Peter Lynds (born May 17, 1975) New Zealand theoretical physicist and philosopher who has made important contributions to the study of time, Zeno's paradoxes and consciousness.

Making Lynds' achievements all the more remarkable, is that he attended university for just 6 months. A controversial figure, Lynds has commonly been compared to Albert Einstein and his work received praise from some of the worlds best scientists, while others have been very vocal and resentful in their dismissal of it.

Lynds' work revolves around time, something he has said has interested him his whole life. The main conclusion of his physics work is that there is a necessary trade off of all precise physical magnitudes at a time, for their continuity (change and movement) over time. More specifically, that there isn't a precise instant in time underlying an object's motion, and as its position is constantly changing over time, and as such, never determined, it also doesn't have a determined relative position at any time. Lynds posits that this is also the correct resolution of Zeno's paradoxes, with the paradoxes arising because people have wrongly assumed that an object in motion has a determined relative position at any instant in time, thus rendering the body's motion static at that instant and enabling the impossible situation of the paradoxes to be derived. A further implication of this conclusion is that if there is no such thing as determined relative position at a time, consequently velocity, acceleration, momentum, mass, energy and all other physical magnitudes, can't be precisely determined at any time either.
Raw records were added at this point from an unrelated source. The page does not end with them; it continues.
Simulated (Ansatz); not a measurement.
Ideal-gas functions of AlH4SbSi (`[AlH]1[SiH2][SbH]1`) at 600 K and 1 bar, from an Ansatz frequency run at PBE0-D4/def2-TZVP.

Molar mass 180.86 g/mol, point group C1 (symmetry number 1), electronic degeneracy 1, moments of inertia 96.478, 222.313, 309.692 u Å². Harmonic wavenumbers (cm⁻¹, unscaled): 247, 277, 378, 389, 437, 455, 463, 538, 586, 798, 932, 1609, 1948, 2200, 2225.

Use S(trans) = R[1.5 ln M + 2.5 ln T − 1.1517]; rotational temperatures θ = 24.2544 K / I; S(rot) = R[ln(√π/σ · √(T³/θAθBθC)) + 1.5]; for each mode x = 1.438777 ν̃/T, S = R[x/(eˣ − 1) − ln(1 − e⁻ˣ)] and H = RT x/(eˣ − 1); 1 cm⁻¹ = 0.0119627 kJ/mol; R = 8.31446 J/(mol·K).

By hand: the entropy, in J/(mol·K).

The other implications of his physics work are that (1) time doesn't actually flow or physically progress, that (2) in relation to indeterminacy in precise physical magnitude, the micro and macroscopic are inextricably linked and both a part of the same parcel, rather than just a case of the former underlying and contributing to the latter, that (3) Chronons, proposed atoms of time, aren’t compatible with a consistent physical description, that (4) it doesn't appear necessary for time to emerge or congeal from the big bang, and that (5) Stephen Hawking's theory of Imaginary time would appear to be meaningless.

Lynds has also done work on the relationship of time to consciousness, perception and brain function. His most notable conclusion in this area is that our seeming innate subjective conception of a present moment in time, and the phenomenon of conscious awareness, are actually one and the same thing.